Search code examples
pythonregexpython-3.5currency

Currency regular expression for GBP/USD/EUR


Need some help with creating a regular expression that satisfies the following rules. Any suggestions would be greatly appreciated.

(1a.) Optionally start with: £, $, €

1b. Currency value must start with one to three digits

2a. Before a comma: There must be one to three digits

2b. After a comma: There must be three digits

2c. After a decimal point: There can only be digits

3a. Currency value must end with one or many digits

[3b.] Value may be followed by: tn/Tn/Trillion/trillion, bn/Bn/Billion/billion, m/Million/million.

(3c.) Optionally end with: p/P/Pence/pence, c/C/Cents/cents, €/Euro(s)/euro(s), Dollars/dollars, Pounds/pounds.

Rule 1a and 3c are mutually exclusive, however one of them must be used:

$1 dollar ✘
1 ✘
$1 ✓
1 dollar ✓

Rule 3b may be used with Rule 1a or 3c, but does not need to be used:

$1 trillion ✓
1 trillion dollars ✓
$1 ✓

Rule 2a/2b may be used zero or many times:

$1 ✓
$1,000,000,000,000 ✓

Rule 2c may only be used once or zero times:

$1 ✓
$1.000 ✓

Expected Result:

$1 dollar ✘
1 ✘
$1,00000.000,000 ✘
1,000.00 ✘

$1 ✓
1 dollar ✓
$1 trillion ✓
1 trillion dollars ✓
$1,000,000,000,000 ✓
$1.000 ✓
$1,000,000,000,000.000000 ✓

Here's what I have so far:

[£€$]?[0-9]+[,.]?[0-9][pcm][ euros| euro]*

Solution

  • The following regex doesn't rely on the values being on separate lines but will also grab them from within a sentence.

    It also assumes that the units "cents", "dollars" and "pounds" can be singular.

    Plus it allows unlimited whitespace between the words and the number, and also no whitespace between the number and the following value word or unit.

    Explanation:

    The following is the basic structure of the regex with sub-expressions represented by values surrounded by two @s:

    (@Prefix@)?(?=(@Value@)(\s*@Postfix@)?)(?(1)\2(?!\3)|(?<!@Prefix@)\2\3)
    |________|    |_______||____________|  |______________________________|
        |             |           |                       |
     Group 1       Group 2    Group 3          Prefix-Postfix Selector
    

    Group 1 optionally matches the prefix.

    Group 2 and Group 3 are captured inside a look-ahead so that when Prefix-Postfix Selector is executed, only Group 1 is part of the overall match.

    Prefix-Postfix Selector is a conditional statement that does the following:

    • If Group 1 (Prefix) is matched, then add Group 2 (Value) to the overall match iff there is no Group 3 (Postfix) following it.
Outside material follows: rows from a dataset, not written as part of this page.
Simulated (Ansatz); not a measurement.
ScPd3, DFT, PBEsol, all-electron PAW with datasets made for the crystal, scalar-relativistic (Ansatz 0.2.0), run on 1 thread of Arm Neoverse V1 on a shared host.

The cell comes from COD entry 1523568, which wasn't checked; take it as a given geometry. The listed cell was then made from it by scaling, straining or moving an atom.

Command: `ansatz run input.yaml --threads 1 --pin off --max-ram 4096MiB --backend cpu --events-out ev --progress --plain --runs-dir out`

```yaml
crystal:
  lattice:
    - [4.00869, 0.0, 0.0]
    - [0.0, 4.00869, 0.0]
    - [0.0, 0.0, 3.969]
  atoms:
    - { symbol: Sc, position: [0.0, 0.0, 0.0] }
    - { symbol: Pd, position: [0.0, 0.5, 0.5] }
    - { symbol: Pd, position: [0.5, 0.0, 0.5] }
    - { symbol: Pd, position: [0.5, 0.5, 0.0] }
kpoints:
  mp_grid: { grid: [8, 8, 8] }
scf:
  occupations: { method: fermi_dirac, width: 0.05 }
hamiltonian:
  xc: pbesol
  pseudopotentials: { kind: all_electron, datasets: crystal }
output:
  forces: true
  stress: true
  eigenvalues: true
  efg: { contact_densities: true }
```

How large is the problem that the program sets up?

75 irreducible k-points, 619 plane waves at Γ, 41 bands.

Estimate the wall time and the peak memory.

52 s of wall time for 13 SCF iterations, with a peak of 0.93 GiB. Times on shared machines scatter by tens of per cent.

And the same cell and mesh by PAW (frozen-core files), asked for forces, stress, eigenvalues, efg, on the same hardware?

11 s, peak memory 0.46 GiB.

    • If no Prefix is matched, then set the overall match to Value followed by Postfix iff there is no Prefix preceding Value.

    The sub-expressions are fairly self-explanatory. The \bs make sure that entire words are matched. Similarly, the negative look-ahead (?![\d.,]) after the number makes sure that that no digits, commas and decimal points are left over.

    @Prefix@:

    [£€$]
    

    @Value@:

    \d{1,3}(?:,\d{3})*(?:\.\d+)?(?![\d.,])(?:\s*(?:[tTbB]n|m|(?:[tT]r|[bBmM])illion)\b)?
    |_____||_________||________||        ||                                            |
    |__________________________||________||____________________________________________|
                 |                   |                          |
       Number, e.g. 12,345.6         |    [[Whitespace] + Value Word, e.g. Tn or Billion]
                                     |
               Makes sure "1000" is not matched, for example
    

    @Postfix@:

    \s*(?:[pP](?:ence)?|[cC](?:ents?)?|€|[eE]uros?|[dD]ollars?|[pP]ounds?)\b
    

    Solution:

    Replacing the placeholders with the sub-expressions leads to this full regex:

    ([£€$])?(?=(\d{1,3}(?:,\d{3})*(?:\.\d+)?(?![\d.,])(?:\s*(?:[tTbB]n|m|(?:[tT]r|[bBmM])illion)\b)?)(\s*(?:[pP](?:ence)?|[cC](?:ents?)?|€|[eE]uros?|[dD]ollars?|[pP]ounds?)\b)?)(?(1)\2(?!\3)|(?<![£€$])\2\3)
    

    Demo


    Caveats:

    • A value like "$1" appearing in a sentence followed by a comma or full stop will not be matched. (For example, only $2 is matched in the sentence This sentence is worth $1, $2 or $3..)

    • A value consisting of a number with commas and/or a decimal point and a value word is allowed, e.g. "1,000,000 million".